By Sara Everingham Posted Thu Sep 10, 2009 7:14am AEST Updated Thu Sep 10, 2009 8:31am AEST The Balibo Five run from the Indonesian Army in a scene from the movie Balibo
Jolliffe's book was the inspiration behind the recent film, Balibo. (www.balibo.com.au)
* Video: 'Indonesia is surprised': Smith (ABC News)
The author of a book on the Balibo Five says the Australian Federal Police's decision to open an investigation into the deaths of five Australian-based newsmen in East Timor in 1975 will be viewed with great interest in East Timor.
Jill Jolliffe wrote the book Cover Up, which was used as the basis for the recent film Balibo.
She says political leaders in East Timor will be watching the events closely, especially in light of their recent decision to release former militia leader Martenus Bere from a Dili jail.
Bere was released at the end of last month on the same day East Timor was celebrating 10 years since its referendum on independence from Indonesia.
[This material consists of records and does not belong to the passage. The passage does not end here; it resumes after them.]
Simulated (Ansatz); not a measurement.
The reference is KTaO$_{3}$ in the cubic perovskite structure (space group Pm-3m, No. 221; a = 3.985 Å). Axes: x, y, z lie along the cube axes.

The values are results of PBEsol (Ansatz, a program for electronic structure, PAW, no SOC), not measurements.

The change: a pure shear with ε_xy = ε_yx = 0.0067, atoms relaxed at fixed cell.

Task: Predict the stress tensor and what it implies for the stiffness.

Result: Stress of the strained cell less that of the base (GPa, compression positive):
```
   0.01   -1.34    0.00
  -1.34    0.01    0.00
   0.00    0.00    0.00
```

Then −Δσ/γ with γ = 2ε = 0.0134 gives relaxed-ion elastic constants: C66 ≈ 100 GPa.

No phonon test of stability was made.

President Jose Ramos-Horta has voiced his opposition to an international tribunal to prosecute those responsible for human rights abuses in East Timor during the Indonesian occupation and in 1999, saying it is important that Indonesia be given time to bring them to justice.
But the President has been quoted in media reports as saying those responsible for the deaths of the Balibo Five should be prosecuted.
There has been vigorous debate in East Timor over Dr Ramos-Horta's stance on the international tribunal.
Jolliffe says the AFP investigation will cause further discussion.
"I think the common people in East Timor will see it as a very interesting example and I think there is a very widespread need and call for justice from ordinary people in East Timor," she said.
"This will strengthen their faith that perhaps one day, they will see justice done for the pretty terrible crimes that were committed against them by the Indonesian army during its occupation of the territory.
An Indonesia and East Timor expert at the University of New South Wales, Dr Clinton Fernandes, says the general population in East Timor will receive the news of the AFP investigation with jubilation.
"Unlike East Timor, Australia is not sharing a land border with Indonesia, no longer has to worry about being attacked by Indonesia and so we can actually make this thing happen."
He says an international tribunal will eventually be set up for East Timor.
"Don't forget that the international tribunal for Rwanda was opposed by only one state, and that was Rwanda, because it had its own fears. But that happened and it has contributed to the valuable jurisprudence to international law.
"Similarly an international criminal tribunal for East Timor will happen. It takes time just like the independence of East Timor takes time... but this is all going to happen."